Hundreds Mourn Civil Rights Hero in Montgomery
Hundreds of mourners paid their respects Friday to a Civil Rights icon who changed their city and the nation.
MONTGOMERY, Ala. -- Hundreds of mourners paid their respects Friday to a Civil Rights icon who changed their city and the nation.
In a memorial service held at the Dexter Avenue King Memorial Baptist Church, Rosa Parks was remembered as a hero whose refusal to give up her seat on a bus helped spark the Civil Rights Movement.
"Without Rosa Parks, maybe there might not have been a Dr. Martin Luther King, (and) maybe the Civil Rights Movement would have begun elsewhere," Southern Poverty Law Center co-founder Morris Dees told a standing-room only crowd.
"And maybe there would have been no Southern Poverty Law Center (because) I was inspired by Rosa Parks."
Speaking at the same church from where Dr. Martin Luther King Jr. helped direct the Montgomery Busy Boycott started by Parks, Dees and others credited Parks with inspiring not only the Civil Rights Movement, but other movements for justice and equality around the world.

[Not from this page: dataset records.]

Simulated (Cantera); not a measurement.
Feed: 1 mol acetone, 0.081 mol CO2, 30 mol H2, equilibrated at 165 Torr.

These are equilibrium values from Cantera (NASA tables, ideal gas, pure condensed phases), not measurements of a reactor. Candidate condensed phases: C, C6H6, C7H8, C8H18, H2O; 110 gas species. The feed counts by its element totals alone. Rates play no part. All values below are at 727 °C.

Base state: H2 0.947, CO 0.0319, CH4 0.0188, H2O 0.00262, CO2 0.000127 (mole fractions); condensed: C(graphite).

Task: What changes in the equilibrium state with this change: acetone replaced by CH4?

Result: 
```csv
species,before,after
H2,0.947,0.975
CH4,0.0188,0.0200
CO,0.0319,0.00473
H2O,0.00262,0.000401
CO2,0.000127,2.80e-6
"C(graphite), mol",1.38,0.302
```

"Rosa Parks was the inspiration not because of any great speech, but simply by the act of her being who she was, someone who refused to let anyone or anything force her to compromise her spirit," said civil rights activist Andrew Young.
Young said Parks led "a life of quiet dignity and self-respect that refused to bow down to laws that she knew were unjust and unfair."
Since her death, mourners across the country have attended services in honor of Parks, who was known to many as the Mother of the Civil Rights Movement. In many cities, including Montgomery, officials roped off seats at the front of buses to honor Parks' act of courage.
On Dec. 1, 1955, Parks refused to give up her seat to a white man on a segregated public bus. The act prompted her arrest and a 381-day boycott of the city's buses, and helped launch Dr. Martin Luther King into the national spotlight.
In recent months many of Parks' supporters have approached current Montgomery Mayor Bobby Bright, asking him to issue an official pardon to Parks. On Friday, Bright said he sees her legacy differently.
"Instead of pardoning her," Bright said, "We should be begging for her pardon for how we treated her."
During the service, speakers called for celebration and inspiration as well as mourning.
"What Rosa Parks would ask us to do is one simple thing," said Bright. "She would want us to go back to our communities and find one thing that we can make different (that would make) life better for the people living there."
"I hope the people of Montgomery can continue to live in her spirit," said Young. "Rosa Parks brought us to the kingdom, and we love her and thank her."